Aha. I’ve been waiting for this book — although technically I don’t really need it. You do.
Beating the likes of Random House and Little Brown and their ilk to the punch, Hippocampus Press just gathered under one set of covers the three volumes of biography Harold Billings wrote covering the life of M. P. Shiel — pal of Arthur Machen, influence on H. P. Lovecraft, mystery, horror, science fiction and adventure writer, and when he was going for it one of the most baroque stylists you’re ever likely to run across.
I got the original releases in their limited first editions and reviewed them, doing my part to nudge along the Shiel Cult. I was lured into it by my pals Steve Eng and John D. Squires, and keep a hand in to this day.
The first two volumes — Early Years and Middle Years — covered Shiel’s origins and emerging literary life in great detail. And as I say in review, who would have thought that one of the most famous British science fiction writers of his era — alongside figures such as H. G. Wells — would have been raised as a black kid in the Caribbean? His Irish and African roots led to a parlor game at Machen’s parties in Gray’s Inn in London, where the guests would try to guess Shiel’s ambiguous racial origins.

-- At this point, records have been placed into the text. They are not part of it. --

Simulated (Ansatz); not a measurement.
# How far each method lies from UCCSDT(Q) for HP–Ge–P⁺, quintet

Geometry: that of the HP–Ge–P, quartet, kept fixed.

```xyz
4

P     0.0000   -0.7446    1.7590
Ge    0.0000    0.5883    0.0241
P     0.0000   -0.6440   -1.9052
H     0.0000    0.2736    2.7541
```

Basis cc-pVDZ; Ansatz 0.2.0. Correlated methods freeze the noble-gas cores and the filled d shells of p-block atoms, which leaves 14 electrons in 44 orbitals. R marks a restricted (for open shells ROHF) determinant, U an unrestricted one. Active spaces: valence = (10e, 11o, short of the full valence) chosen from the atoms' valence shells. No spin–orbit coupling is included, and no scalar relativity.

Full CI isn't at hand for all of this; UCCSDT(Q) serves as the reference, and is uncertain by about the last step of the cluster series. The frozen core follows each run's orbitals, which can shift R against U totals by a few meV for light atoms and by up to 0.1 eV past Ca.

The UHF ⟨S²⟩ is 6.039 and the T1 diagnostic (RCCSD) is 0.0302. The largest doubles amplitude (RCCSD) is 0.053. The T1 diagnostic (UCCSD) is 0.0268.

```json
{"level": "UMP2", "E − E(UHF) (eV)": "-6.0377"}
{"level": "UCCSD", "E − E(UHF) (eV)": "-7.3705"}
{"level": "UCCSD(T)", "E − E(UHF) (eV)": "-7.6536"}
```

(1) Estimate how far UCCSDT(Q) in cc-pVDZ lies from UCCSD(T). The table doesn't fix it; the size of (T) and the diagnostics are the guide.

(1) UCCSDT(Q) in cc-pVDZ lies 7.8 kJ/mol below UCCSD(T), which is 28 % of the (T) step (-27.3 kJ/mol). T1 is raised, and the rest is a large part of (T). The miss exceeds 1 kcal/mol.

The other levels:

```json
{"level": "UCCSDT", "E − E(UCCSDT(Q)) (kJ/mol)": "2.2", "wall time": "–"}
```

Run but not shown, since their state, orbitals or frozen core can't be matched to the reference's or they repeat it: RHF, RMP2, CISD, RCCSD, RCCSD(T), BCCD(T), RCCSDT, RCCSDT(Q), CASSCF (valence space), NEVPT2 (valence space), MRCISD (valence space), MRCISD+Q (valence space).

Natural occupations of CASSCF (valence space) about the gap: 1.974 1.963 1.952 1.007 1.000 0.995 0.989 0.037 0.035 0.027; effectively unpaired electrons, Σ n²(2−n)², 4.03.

The book that would have been Final Years didn’t get the same depth of detail, appearing instead as the truncated An Ossuary for M. P. Shiel. Done as a deluxe small hardback in Bucharest in a run of some 85 copies, when I did my review I worked off a Word doc Billings sent along — the first edition had sold out before I heard it existed.
Now you can grab all three in a solid trade paperback — or eBook — and if you have any interest in Shiel, obviously the Billings bio is essential. If you are working in the vicinity of Lovecraft criticism or the history of early science fiction, more valuable additions to your reference collection. And Billings wasn’t boring — the 500 pages in one volume do clip along.
Looks as if the price will hover around $30. Pretty much the usual these days. But to put it into perspective for the hesitant, a lot cheaper and easier than sucking around trying to round up the first editions. The late Scott Connors noticed my review of Ossuary on June 2, 2016. Lucky for me, Scott was undergoing one of the occasional financial slumps that shadowed him around and asked if I wanted to buy his copy to help him out. On August 15, 2016 I handed over $200 for copy 45 of 85. Happy to do it, but a couple of bills makes $30 seem like a steal, right?
This omnibus contains all the material — including the many photos — from the original trilogy, plus a few useful extras such as a list of Shiel’s books — and a list of known periodical appearances “Compiled by John D. Squires.” The late great JDS, a Shiel fanatic for many years, also gets major play in a footnote or two.
A footnote to M. P. Shiel — JDS would have loved it.